Pashinian Defends Choice Of National Security Aide

Nagorno-Karabakh - Armenian Prime Minister Nikol Pashinian walks through Karabakh Armenian trenches on "the line of contact" with Azerbaijan, September 18, 2018.

Prime Minister Nikol Pashinian defended on Wednesday his decision to appoint an Armenian army general sacked following the 2016 war in Nagorno-Karabakh as his national security adviser.

The appointment of Major-General Arshak Karapetian, the former chief of Armenia’s military intelligence service, was announced on Monday. Pashinian’s office gave no reasons for it.

Karapetian and two other senior military officials were fired in April 2016 by then President Serzh Sarkisian more than three weeks after the outbreak of heavy fighting around Karabakh that nearly escalated into a full-scale Armenian-Azerbaijani war. About 80 Armenian soldiers and volunteers were killed during four-day hostilities stopped by a Russian-brokered ceasefire.
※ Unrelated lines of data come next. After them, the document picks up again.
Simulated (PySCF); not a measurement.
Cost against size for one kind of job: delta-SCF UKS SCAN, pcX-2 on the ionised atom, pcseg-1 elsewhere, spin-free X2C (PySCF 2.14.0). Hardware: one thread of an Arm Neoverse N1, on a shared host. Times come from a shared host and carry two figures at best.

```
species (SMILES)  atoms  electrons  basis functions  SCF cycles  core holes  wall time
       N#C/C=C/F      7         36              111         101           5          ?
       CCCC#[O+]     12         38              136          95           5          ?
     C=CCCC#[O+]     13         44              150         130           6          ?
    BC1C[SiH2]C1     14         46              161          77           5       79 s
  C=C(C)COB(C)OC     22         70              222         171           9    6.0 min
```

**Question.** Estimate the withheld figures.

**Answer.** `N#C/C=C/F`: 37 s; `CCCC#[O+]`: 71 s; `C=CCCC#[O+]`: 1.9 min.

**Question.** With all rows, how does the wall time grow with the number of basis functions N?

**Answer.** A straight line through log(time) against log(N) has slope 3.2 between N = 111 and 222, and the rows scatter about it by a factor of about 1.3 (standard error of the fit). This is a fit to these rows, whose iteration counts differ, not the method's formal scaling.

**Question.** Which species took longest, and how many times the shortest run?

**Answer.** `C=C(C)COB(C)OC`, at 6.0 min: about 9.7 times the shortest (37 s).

Azerbaijani troops captured several heights at northern and southern sections of the Karabakh “line of contact” but failed to advance farther. According to independent sources in Baku, at least 92 Azerbaijani soldiers, many of them members of special forces, died in action.

Sarkisian said at the time that Armenian military intelligence failed to get “precise information” about the Azerbaijani offensive beforehand. “Had we had [such intelligence] the Azerbaijanis would have suffered much greater losses and failed to seize those several meters [of land,]” he told the Bloomberg news agency a few days before the high-profile sackings.

Pashinian’s decision to appoint one of the sacked military officials to his staff was therefore criticized by some commentators. The premier dismissed the criticism when he spoke to journalists in the town of Dilijan.

“Those who mention that Arshak Karapetian was fired by Serzh Sarkisian as a result of those events also say that Serzh Sarkisian is a just arbiter who made a just decision,” he said. “I have read dozens, if not hundreds, pages of secret materials about the four-day war and found nothing in those materials about the absence or lack of intelligence data.”

Pashinian expressed confidence that Karapetian will properly perform his new duties.

Pashinian’s chief of staff, Eduard Aghajanian, told RFE/RL’s Armenian service earlier in the day that Karapetian will advise the prime minister on national security issues.